Why Online Chat Support is Good
From an organizational standpoint, chat support is cheaper than a phone call and it keeps the customer engaged without having to switch channels. Both brands and consumers appreciate the seamlessness of this experience.
An added value for the consumer, is that they can multi-task, meaning they don’t need to set aside dedicated time to resolve their issues. That said, consumers expect that their problem will be solved in a reasonable amount of time. And that the brand values their time.
Today we want to stress the importance of the implementation of this great customer experience tool.
What Happens When Things Go Wrong
Here is an example of our own bad experience last night. Let’s analyze what is happening to gain a better understanding of the implementation failures.
1) The agent is asking the customer for patience after the customer explained there was no time to spare.
2) The agent shared that this relationship is actually a threesome…
3) From the customer’s perspective, the speedy channel of online chat just became impersonal and inefficient.

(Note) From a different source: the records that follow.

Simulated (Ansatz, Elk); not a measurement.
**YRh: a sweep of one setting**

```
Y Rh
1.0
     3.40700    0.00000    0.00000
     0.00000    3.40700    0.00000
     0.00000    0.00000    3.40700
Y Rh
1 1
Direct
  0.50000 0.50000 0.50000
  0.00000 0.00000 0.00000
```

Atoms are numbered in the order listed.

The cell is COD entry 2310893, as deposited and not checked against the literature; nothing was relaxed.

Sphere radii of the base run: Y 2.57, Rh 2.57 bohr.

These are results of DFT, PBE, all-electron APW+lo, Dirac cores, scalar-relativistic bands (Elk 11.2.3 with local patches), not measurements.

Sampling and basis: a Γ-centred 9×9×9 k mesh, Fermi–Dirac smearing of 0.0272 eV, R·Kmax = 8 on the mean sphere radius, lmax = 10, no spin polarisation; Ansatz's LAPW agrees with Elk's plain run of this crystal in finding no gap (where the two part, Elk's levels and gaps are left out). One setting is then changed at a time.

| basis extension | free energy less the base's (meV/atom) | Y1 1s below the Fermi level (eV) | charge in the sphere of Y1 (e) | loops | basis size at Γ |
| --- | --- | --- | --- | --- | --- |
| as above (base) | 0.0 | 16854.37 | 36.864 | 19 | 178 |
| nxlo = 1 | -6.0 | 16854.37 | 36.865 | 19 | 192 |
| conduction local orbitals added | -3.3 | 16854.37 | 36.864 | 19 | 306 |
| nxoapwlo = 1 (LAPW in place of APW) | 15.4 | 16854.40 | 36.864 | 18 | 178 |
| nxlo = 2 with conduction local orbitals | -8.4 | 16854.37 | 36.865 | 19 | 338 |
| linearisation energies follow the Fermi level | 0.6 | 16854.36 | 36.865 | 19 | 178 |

We understand the need for the business case to work and that unless there is some attrition in the contact centers, the online chat turns into a bad investment.
So How Do You Solve That?
We would argue that, even with the attrition dollars, you are still not going to pay for the new ongoing licensing and tech support costs. So why not keep the ratio a little more generous and have one agent serve two people rather than 4 people?
Perhaps then, you will be able to keep at least the illusion of dedicated customer care and will not make your customers fall asleep on their computers waiting for their turn to be helped.